There’s a Hole in The Roof!

One of the most wonderful accents that an designer/builder can employ is the use of outside light let into the somber and dark interior of a building, punch it up with energy! I had predicted that I had a problem spot in the middle of my entry area of my new home.

Then I eliminated the vaulted ceiling fronted with a peak window at the front door, flattened the ceiling out so I could gain an attic platform onto which I could mount the air handler/indoor coil for the ductless heat system. It became even darker, drained of outside light.

I had asked from the original design conception, to have a pair of skylights over this center section of the new home. And continually I had been cautioned by all of the professionals this probably wouldn’t work because of the two different stacked roofs over my area in need of light. Well it was complicated, but we got it figured out!

Then this last week we got the roof covered with plywood, and walls sheet-ed, so that the remaining holes were where windows would be going. It became obvious that I had predicted the dark spot correctly. This home has extended overhangs to four feet, as opposed to 18 normal inch overhangs. This limits natural light even more.

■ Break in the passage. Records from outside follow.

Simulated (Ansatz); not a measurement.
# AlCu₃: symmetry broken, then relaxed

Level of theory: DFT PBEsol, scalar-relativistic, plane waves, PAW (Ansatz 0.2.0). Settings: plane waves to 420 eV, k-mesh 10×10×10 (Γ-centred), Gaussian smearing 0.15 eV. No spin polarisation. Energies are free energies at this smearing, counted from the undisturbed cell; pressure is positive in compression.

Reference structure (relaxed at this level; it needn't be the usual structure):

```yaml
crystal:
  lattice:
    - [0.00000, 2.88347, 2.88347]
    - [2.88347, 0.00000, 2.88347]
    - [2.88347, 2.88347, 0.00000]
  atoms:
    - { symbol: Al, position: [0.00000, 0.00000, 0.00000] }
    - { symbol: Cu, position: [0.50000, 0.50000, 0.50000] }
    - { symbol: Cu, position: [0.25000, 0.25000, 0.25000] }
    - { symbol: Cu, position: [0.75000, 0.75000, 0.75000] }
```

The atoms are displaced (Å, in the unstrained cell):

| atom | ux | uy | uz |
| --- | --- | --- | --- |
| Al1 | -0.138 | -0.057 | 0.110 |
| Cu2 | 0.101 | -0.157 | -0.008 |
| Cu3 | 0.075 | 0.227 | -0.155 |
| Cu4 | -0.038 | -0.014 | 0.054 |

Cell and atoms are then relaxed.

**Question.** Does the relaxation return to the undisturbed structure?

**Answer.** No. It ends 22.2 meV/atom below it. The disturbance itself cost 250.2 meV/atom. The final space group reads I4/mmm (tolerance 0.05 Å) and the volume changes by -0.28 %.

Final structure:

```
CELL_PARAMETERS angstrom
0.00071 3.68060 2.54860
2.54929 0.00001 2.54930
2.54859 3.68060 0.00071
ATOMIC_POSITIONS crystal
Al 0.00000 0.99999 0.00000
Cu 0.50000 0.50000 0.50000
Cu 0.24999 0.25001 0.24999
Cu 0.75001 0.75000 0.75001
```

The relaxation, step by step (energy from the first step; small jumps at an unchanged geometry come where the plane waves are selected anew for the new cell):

Velux skylights to the rescue. This is a brand of skylight that I’ve used for 30 plus years. The technology contained in these marvelous pieces of equipment is simply superior to anything else available. The newest models are solar powered, with self-contained shades and rain sensors to close automatically during rain showers. One thing I appreciate about skylights is their ability to enhance natural cooling convection.

Cottage in the Woods - skylight over entrance living room.

Cottage in the Woods - skylight over entrance in living room area.